Some people – perhaps from hope rather than experience – have the idea that if they invested a small amount in each of 50, 100 or even more shares, they might strike it lucky.
The idea of getting in early on the next Nvidia or Filtronic can set people’s minds (and calculators) racing when it comes to building serious wealth. But I think a different approach could offer more a less scattershot chance of success.
Investing, not gambling
Of course, if I had bought Nvidia shares early in their journey, I doubt I would now be complaining!
But I am an investor, not a gambler. To my mind, putting money into dozens or even hundreds of different shares in the hope that one or two them strike it big seems more like gambling.
After all, with such a large portfolio, how could I possibly hope to get to know the ins and outs of individual companies and assess their prospects?

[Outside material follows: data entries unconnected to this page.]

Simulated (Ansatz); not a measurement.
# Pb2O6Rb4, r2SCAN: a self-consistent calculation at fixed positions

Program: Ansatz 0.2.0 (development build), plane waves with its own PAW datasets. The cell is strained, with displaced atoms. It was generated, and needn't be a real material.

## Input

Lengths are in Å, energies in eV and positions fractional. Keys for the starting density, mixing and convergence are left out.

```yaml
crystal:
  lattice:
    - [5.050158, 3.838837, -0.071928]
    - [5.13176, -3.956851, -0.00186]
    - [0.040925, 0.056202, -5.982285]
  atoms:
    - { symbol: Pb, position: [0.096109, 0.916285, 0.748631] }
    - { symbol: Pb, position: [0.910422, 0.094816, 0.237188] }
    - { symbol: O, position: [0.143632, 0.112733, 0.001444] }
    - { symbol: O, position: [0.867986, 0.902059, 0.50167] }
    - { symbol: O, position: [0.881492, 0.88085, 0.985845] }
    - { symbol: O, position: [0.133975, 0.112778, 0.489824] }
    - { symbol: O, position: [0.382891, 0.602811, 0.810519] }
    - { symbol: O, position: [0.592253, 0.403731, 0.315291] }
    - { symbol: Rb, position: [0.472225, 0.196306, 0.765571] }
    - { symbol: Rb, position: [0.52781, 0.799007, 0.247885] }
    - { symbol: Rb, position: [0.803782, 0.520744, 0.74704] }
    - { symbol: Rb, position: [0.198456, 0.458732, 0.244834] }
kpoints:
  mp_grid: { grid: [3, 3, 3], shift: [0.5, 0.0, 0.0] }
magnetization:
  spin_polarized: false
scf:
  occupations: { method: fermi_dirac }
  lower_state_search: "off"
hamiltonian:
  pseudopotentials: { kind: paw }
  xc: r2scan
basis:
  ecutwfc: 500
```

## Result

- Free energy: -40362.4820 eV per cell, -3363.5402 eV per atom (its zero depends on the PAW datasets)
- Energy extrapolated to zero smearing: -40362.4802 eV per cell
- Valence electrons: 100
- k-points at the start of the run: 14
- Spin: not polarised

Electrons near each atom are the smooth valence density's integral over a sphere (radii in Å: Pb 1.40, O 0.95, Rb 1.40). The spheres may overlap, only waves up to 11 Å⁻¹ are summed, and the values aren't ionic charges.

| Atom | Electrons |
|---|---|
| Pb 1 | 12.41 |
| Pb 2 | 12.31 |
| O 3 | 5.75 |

While one or two shares could do well – perhaps even spectacularly well – there would likely be a fair number of duds in this approach of trying to cover the waterfront.
Zooming in on shares with brilliant prospects
That is why I think the smart way for someone to aim for a million is to do less, not more.
This can be illustrated quite simply. Over the past five years, the FTSE 100 index of leading British shares has risen 43%. But someone who bought only the best-performing 20 would have recorded an even stronger performance.
Someone who only bought the top five would have done even better.
Setting realistic goals
Of course, it is important to be a realistic investor not a daydreamer. Even with a brilliant return, someone who wants to aim for a million has a far quicker chance of success if they start with, say, £200k than if they start with £1k. I say “start with”, but that could be money they drip feed in over time.
But there is another big challenge here. Looking back over the past five years with the benefit of hindsight, anyone can see what shares did brilliantly.
But looking forward – as we must as investors – deciding what shares look most promising is a question of informed judgement, not fact.
Hunting for the right indicators
I am hanging on to my Bunzl (LSE: BNZL) shares because I hope they can do very well in the coming five years, whereas in the past five Bunzl’s share price gain of 2% lags far behind the FTSE 100.
There will be challenges. Inflation eating into profit margins is one, due to Bunzl’s complex global supply chain and the role of petrochemicals in producing some of its catering disposables like cutlery. High oil prices could hurt.
But the company has honed its business model over decades (and grown its dividend per share each year for decades too).
It benefits from a large customer base with regular needs for items from loo rolls to food trays. It has substantial economies of scale and aims to keep growing.